Show me the money: Athletes get ready to sprint for cash after the London Olympics

featutres-sports-ads-200The fat lady – or at least the Spice Girls – may have sung out the London Olympics, but for many the closing ceremony was a starting gun.

For athletes hoping to make hay from their medals or memory-sticking moments, to businesses who helped build the Games infrastructure and want to use their brand association to further their fortunes, to Big Bash League teams dallying with Jamaican sprinters and sports bodies looking through the window at the autopsy into our performance and reaching out for the next wads of funding – this is the time coaches step out and the dealmakers go to work.

Athlete Sally Pearson cleared the first hurdle by winning the gold medal she was favoured for. Her cooking sessions in Coles aprons with Curtis Stone are just the cream. Manager Robert Joske, once the guiding force behind brand SR Waugh and still Simon Katich, heads into a period of renegotiations with her four blue chip sponsors, who already pay her, combined, in the region of $500,000.

It’s a different story for swimmer James Magnussen who missed out on a gold by the width of an apostrophe, elevating the CommBank’s Mr. T into the smartest guy in the room, making C-A and N out to be optimistically naive.

Anna Meares fell foul of the IOC sponsorship police before the Games with a TV and magazine spot for the Australian Mining Council but aside from them the Queenslander may struggle to find a niche, unless Bundy or Australian Women’s Weekly Cookbook picked up on her quote on return. When asked what she wanted, she replied “a rum and a lamington”.

Joske has acknowledged that most Australian competitors, even gold medallists, who received a $20,000 award via the IOC, will return to an indifferent sponsorship marketplace, continuing a period of financial frustration for them.

London 2012 was touted as the Social Games. Athletes were eager to exploit the new technologies by cutting out the media middlemen and taking the role for themselves; becoming a direct channel to sell their sponsors’ wares direct to their adoring-slash-gullible public.
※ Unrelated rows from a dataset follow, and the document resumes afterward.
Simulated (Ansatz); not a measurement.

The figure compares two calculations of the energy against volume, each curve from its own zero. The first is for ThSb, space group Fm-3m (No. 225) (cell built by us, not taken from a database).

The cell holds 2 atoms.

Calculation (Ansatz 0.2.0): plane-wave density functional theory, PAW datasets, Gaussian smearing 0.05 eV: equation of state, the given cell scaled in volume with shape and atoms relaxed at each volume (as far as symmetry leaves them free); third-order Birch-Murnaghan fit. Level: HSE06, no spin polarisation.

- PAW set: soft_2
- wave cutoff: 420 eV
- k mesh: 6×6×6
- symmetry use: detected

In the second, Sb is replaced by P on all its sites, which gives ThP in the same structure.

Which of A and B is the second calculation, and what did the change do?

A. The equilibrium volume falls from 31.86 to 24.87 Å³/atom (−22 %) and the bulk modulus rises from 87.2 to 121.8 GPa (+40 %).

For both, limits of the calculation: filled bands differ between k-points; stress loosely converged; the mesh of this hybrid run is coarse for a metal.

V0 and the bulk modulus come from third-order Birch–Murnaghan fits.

In this way they hoped to make themselves more valuable to existing and potential sponsors and secure a larger share of the riches the Games generates.

Many were frustrated to find the IOC rules stopped them doing that, although Usain Bolt managed some sneaky tweets about a fragrance peddled by Puma, a company that has paid him an estimated $24 million deal over three years. Some athletes are bigger than the Games.

For smaller fry, the official protection period for Olympic sponsors, covered by the now famous Rule 40 of the IOC participation agreement, ended yesterday (August 16), allowing athletes free reign to become salesmen.